Algerian authorities on March 13 threatened to withdraw for good the media accreditation of international television broadcaster France 24, alleging “blatant bias” in its coverage of the country’s pro-democracy protest movement.

“A final warning before the permanent withdrawal of accreditation was sent to France 24,” a ministry statement said.

“The bias of France 24 in the coverage of the Friday [March 12] marches is blatant, going so far as to resort, without restraint, to archival images . . . to help anti-national remnants consisting of reactionary or separatist organisations,” the communications ministry alleged.

It was referring to the outlawed Islamist movement Rachad and Movement for the Self-Determination of Kabylie (MAK), a traditionally restive region in the northeast.

“We are trying to do our work as honestly as possible,” France 24 director Marc Saikali told AFP. “We’re just doing our job within the rules which have been set out.

“We don’t take sides, and we certainly don’t have any kind of agenda aimed at destroying anything.”

Anti-regime protests broke out in Algeria in February 2019 when then-president Abdelaziz Bouteflika said he would stand for a fifth term in office.

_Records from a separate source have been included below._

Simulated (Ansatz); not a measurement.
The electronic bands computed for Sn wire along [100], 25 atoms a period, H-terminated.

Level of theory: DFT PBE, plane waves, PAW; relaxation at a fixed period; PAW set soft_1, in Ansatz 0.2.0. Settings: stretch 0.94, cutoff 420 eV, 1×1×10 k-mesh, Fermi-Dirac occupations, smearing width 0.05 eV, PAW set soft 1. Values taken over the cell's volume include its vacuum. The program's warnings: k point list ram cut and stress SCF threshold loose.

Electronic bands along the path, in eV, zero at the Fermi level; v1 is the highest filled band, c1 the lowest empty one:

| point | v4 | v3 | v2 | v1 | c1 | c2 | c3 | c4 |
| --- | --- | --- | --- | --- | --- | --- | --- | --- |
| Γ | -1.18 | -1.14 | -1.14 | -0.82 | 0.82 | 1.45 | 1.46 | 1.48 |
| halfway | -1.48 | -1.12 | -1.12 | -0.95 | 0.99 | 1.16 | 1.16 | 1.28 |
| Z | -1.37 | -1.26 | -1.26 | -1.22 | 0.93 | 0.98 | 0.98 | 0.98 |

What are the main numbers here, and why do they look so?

The ailing strongman was forced to step down weeks later, but the movement has continued with demonstrations demanding a sweeping overhaul of a ruling system in place since Algeria’s independence from France in 1962.

Communications minister and government spokesman Ammar Belhimer summoned the France 24 bureau accredited in Algiers to warn “against what appears to be subversive activity, illustrated by unprofessional practices hostile to our country”, the official Algeria Press Service (APS) reported.

According to the ministry, the channel “is striving to rejuvenate at all costs these counter-revolutionary ‘prefabricated upheavals’ instigated by NGOs that are well-established in Paris and other European capitals” – a reference to press freedom watchdog Reporters Without Borders (RSF) and rights group Amnesty International, among others.

Foreign media working in Algeria are subject to bureaucratic, opaque and arbitrary press accreditation procedures which grant them permission to work in the country.

Agence France-Presse’s (AFP) Algeria bureau chief, Philippe Agret, was appointed in October 2019, but authorities have failed without explanation to provide him with any accreditation.

Working conditions remain difficult for Algerian journalists, who are exposed to prosecution and even imprisonment, as well as hostility from some activists.

On March 12, a France 24 team was among journalists who were verbally abused by a group of protesters taking part in the weekly demonstrations, an AFP reporter witnessed.

Demonstrators have charged some foreign media of siding with the regime, while Algerian journalists working for French outlets have been accused of representing a country seen as a supporter of President Abdelmadjid Tebboune.

Tebboune was elected in December 2019 on low turnout in a poll boycotted by the protest movement.

RSF ranked Algeria 146 out of 180 countries and territories in its 2020 World Press Freedom Index, a 27-place drop from 2015.